Retail Bank Employees
Banks looking for guidance regarding incentive compensation plans for employees may look to the Interagency Guidance on Sound Incentive Compensation of 2010 (Guidance). Issued by the Office of the Comptroller of the Currency (OCC), the Board of Governors of the Federal Reserve System (Board), the Federal Deposit Insurance Corporation (FDIC) and Office of Thrift Supervision, the Guidance was passed in response to the financial crisis that began in 2007 and is premised on three key principles for incentive compensation plans: (1) provide employees incentives that do not encourage excessive risk-taking beyond the organization's ability to effectively identify and manage risk; (2) be compatible with effective controls and risk management; and (3) be supported by strong corporate governance, including active and effective oversight by the organization's board of directors.

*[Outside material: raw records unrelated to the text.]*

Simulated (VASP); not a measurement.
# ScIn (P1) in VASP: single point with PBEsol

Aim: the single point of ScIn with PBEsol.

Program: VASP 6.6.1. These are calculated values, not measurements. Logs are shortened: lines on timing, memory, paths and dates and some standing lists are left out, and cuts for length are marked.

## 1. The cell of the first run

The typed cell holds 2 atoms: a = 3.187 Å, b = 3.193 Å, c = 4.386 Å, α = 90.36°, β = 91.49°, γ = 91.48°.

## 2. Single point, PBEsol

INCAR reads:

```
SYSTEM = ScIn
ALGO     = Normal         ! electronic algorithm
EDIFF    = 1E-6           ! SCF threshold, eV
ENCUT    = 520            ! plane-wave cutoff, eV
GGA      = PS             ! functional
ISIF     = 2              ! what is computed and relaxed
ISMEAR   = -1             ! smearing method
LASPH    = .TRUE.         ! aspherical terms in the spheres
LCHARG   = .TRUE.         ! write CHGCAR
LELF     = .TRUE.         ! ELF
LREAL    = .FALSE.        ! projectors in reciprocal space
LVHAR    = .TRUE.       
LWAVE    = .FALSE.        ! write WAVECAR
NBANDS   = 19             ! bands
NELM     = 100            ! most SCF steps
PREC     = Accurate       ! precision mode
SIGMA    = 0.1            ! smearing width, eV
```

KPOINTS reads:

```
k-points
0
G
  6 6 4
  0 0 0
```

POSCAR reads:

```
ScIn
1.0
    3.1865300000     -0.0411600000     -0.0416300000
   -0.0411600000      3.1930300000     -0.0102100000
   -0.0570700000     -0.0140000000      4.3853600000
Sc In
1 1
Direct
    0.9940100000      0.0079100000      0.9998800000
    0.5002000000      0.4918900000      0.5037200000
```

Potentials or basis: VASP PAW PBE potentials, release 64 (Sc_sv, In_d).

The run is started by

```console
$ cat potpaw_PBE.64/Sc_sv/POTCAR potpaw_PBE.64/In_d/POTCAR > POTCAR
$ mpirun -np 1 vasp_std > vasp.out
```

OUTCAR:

While primarily designed for executive incentive compensation arrangements, the Guidance also applies to employees who individually or collectively have the ability to expose the bank to material amounts of risk. Although the Guidance may not have been written with retail bankers in mind, recent events have demonstrated that employees - especially those in direct contact with customers - have the ability to expose a bank to significant risk.
Going forward, banks may expect additional regulatory requirements. Section 956 of the Dodd-Frank Wall Street Reform and Consumer Protection Act (Dodd-Frank) directs six agencies to jointly issue regulations or guidelines that would apply to financial institutions with total assets of $1 billion or more (covered institutions). On or about May 16, 2016, the OCC, the Board, the FDIC, the National Credit Union Administration (NCUA), the Securities and Exchange Commission (SEC), and the Federal Housing Finance Agency (FHFA) (collectively, the Agencies) issued a notice of proposed rulemaking (NPRM) to revise the proposed rule issued by the Agencies on April 14, 2011.
Under the NPRM, Covered Institutions would be subject to general prohibitions on incentive-based compensation arrangements that could encourage inappropriate risk-taking by providing excessive compensation or that could lead to a material financial loss. The comment period, which remained open through July 22, 2016, elicited comments from various industry stakeholders. The Agencies have yet to issue a final rule.
Mortgage Loan Originators
The mortgage industry is no stranger to regulation. Dodd-Frank made significant changes to the industry following the housing collapse. Most notably, Dodd-Frank directed the Consumer Financial Protection Bureau (CFPB) to issue detailed rules concerning mortgage loan originator compensation.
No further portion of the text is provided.